I let my students hate me and it was fantastic!

The primary purpose of the lesson was to conduct a little experiment with the help of my students; I wanted them to reflect on the differences between colloquial and written language to determine if it could be an explanation for cyberbullying and, more importantly, if both should be considered one and the same. My intention is to use the results to see how we could work on this process in schools. The idea was to use myself (as I so often do) so I wrote some offensive things on paper that I have either had said to me, sent via text or things I believe some would say/write to me given the chance. This turned into six very personal and offensive sentences (bear with the translations as not all work in english so well):

Fucking wog(nigger) pig, go back home!

You are so fucking fat, you fatso!

Do you understand how fucking stupid you look in a skirt? Fucking gay!

Fucking nigger! Go die!

For fuck sake, you are supposed to be a man but have tits! Diet, you’re repulsive!

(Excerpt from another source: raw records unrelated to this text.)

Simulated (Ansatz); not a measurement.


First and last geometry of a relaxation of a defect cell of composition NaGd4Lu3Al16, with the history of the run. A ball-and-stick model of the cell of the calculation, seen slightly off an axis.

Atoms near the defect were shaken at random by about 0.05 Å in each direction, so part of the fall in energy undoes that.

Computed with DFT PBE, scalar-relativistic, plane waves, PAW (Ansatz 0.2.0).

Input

Nobody likes you, everybody hates you how do you not get that?

I described the exercise as clearly as possible and six of my students volunteered to stand up, receiving each a piece of paper containing of one of the sentences.
First: Each student with a sentence came forth one by one and showed what was on the paper they had received
Second: Each student got to come out to me, outside the classroom one by one, and read out what was on the paper.
Epilogue: My initial thoughts were that it would be intensely difficult but in some ways very clear, and so it was. The students thought the lesson was tough but having to read these derogatory statements to me was far more difficult than just showing me the paper!
Some of the students' feedback:
- The most difficult thing was that I had to say something I didn’t like or think.
- It was horrible because it felt like I had hurt you despite not wanting to.
- It was far easier to just show you the note than to say the words to you.
Afterwards we had a lengthy discussion about what we just did, for example, was there a difference between hiding behind the note and looking me in the eye and reading it? How come? Is it a part of the cyberbullying problem we face today? The atmosphere in the classroom was magic to say the least, vibrant! From a teacher's perspective as magical as it gets! The students contributed with mature, well thought through interjections and comments which as a teacher just warmed my heart!
I asked: “How did people hate before the internet do you think?” and told of how I, at their age, was bullied (sometimes even the bully) and that these are the biggest reasons I am a teacher today - to, in some way, repent for things I myself did as a child. I was nearly in tears, but I wasn’t the only one. Simply put an emotional yet powerful lesson for all.
What I hadn’t given any consideration to when planning the exercise was how it would affect me emotionally. I did not expect to react the way I did, even if for the students sake I wore a smile it caused a lot of pain. It was painful to read the words despite being the one who wrote them. It was unbelievably difficult to hear them from somebody else. It was not the easiest thing to express how it felt for me to the students, but it was necessary…
This lessons was one of those lessons that nobody I know has been part of or has had themselves. This lesson though was one of the biggest experiences in my teaching career - it felt important, it felt direct and it felt necessary.